Tuesday, January 13, 2009

The Motif of Harmul Sensation


An always delightful literary device, the motif of harmful sensation is present in what are some of my favorite stories. The basic idea is that an object can have an effect on a person simply by virtue of being seen or heard or touched. Usually that effect is one you'd rather not have had.

Some examples:

The Zahir by Jorge Luis Borges

Medusa, in the Myth of Perseus

'The Funniest Joke in the World' sketch by Monty Python

Folk tales are full of these sorts of things: the evil eye, the danger of looking directly at a god, the once popular idea that anyone who read all of The Thousand and One Nights would go mad.

One of the great exemplars of this small but charming genre is The King in Yellow, by Robert Chambers, which I have just finished reading. It is a book of loosely connected short stories all featuring (either in passing or in the forefront of the narrative) a fictional book called, surprisingly enough, The King in Yellow. Anyone who happens to read this insidious book either goes slowly mad or dies soon after.

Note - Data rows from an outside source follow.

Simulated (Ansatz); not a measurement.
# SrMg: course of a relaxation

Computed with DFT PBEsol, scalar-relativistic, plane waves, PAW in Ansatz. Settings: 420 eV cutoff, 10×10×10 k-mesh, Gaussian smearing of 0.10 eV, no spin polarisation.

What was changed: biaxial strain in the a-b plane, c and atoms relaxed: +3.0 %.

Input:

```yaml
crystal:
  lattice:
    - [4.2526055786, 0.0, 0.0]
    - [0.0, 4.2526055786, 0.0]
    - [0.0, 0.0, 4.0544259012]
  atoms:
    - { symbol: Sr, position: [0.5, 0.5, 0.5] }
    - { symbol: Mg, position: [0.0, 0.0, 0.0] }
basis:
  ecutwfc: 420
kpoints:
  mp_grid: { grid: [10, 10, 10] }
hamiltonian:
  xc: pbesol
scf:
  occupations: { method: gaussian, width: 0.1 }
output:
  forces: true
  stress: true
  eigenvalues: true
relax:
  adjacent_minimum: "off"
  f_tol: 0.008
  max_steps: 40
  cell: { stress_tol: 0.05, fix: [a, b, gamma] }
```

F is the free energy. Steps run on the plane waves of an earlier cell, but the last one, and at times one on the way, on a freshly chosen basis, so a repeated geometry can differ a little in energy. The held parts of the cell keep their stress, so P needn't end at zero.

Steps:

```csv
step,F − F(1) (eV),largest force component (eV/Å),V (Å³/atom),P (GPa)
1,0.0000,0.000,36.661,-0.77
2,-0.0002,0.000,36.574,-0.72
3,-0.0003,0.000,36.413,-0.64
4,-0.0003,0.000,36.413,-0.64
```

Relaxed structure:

The stories were all written in the late 1890s and one can tell. They have a kind of Victorian quaintness and perhaps even stiffness about them that is a dead giveaway. Chambers wrote scores of sappy romance stories when he wasn't penning horror tales and that influence is also keenly felt. Still, they go down easy, are creepy enough, and were terribly influential on H.P. Lovecraft and Arthur Machen and guys like that, so they have plenty to recommend them.

I haven't put much thought into a review of the book, but it is easy to at least say the following two things about it:

Anyone who is a fan of classic horror stories would get a kick out of these.

The King in Yellow isn't high literature, but it made for a really pleasant snack of a read and I don't regret the afternoon spent on it.